IF IT ain’t broke, don’t fix it. But the fact that BBC Scotland is set to embark upon a period of major change with the appearance of a new multi-platform channel, suggests the broadcaster recognises a reboot is required.

There are clearly problems at Pacific Quay; the Glasgow-based operation is no longer able to carry so many programmes to the network, which has long been a benchmark of success.

Now, the hunt is on for a running sitcom to achieve the longevity of a Rab C.Nesbitt, particularly given the demise of Still Game. Yes, Two Doors Down has been a great runner. But for how long? And BBC Scotland really can’t continue to cite opt out shows such as Scots Squad and Only An Excuse? as major success stories.

Yes, Mrs Brown’s Boy is made in Glasgow but that’s because of Brendan O’Carroll’s insistence on filming in Glasgow.

Drama output too is down; gone are the halcyon days of continued network success with the likes of Hamish Macbeth. Yes, Shetland has hit the mark, but it contrasts with the innate silliness of the likes of Trust Me.

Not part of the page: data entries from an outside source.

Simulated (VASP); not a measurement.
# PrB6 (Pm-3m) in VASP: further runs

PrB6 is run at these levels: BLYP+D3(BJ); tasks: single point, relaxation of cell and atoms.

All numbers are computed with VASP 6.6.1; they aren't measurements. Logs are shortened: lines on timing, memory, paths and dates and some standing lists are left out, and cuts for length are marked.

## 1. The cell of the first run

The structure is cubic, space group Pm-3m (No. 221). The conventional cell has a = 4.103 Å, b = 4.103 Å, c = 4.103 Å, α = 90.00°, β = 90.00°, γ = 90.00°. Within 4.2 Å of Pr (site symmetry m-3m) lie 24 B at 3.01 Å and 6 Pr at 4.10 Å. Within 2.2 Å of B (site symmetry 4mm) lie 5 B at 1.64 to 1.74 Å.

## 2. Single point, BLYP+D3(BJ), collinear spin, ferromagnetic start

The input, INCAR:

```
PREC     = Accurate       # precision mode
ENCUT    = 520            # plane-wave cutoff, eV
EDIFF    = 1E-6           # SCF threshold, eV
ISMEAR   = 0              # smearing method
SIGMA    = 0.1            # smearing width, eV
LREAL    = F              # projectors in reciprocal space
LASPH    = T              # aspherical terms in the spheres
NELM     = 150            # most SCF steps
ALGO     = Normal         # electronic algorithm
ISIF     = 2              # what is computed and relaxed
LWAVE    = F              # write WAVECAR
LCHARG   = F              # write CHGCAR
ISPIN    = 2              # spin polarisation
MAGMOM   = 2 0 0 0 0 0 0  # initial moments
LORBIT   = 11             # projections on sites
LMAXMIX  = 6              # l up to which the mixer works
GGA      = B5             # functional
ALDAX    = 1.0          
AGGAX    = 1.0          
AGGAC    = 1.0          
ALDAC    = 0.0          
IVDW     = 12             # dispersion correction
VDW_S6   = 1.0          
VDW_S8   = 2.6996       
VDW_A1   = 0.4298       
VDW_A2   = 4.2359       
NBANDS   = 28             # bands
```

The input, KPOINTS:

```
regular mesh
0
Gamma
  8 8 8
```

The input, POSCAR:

It has long been argued too that soap River City swallows a major part of the drama budget - with less than half a million viewers and Scots audience. And grenades of complaint are regularly launched against the London production companies who open an office in Glasgow and call themselves Scottish.

And while viewing figures in Scotland are holding up, viewers are the most critical and least supportive of any demographic group in the UK. Which suggests new BBC Scotland boss Steve Carson will right now be looking to take BBC Scotland to a younger audience, those currently teased by YouTube or Netfilix. The Northern Ireland-born award winning broadcaster will be keen to see quality programmes such as Belfast-filmed Line of Duty emerge from Glasgow.

That’s not to say BBC Scotland is entirely untuned from its audience. Documentaries as diverse as the Gaelic Bus to Billy Connolly’s life story feed the cultural hunger. But when only one in six viewers definitely plan to watch the new channel, according to research commissioned by the broadcaster, a major shake-up is on the way.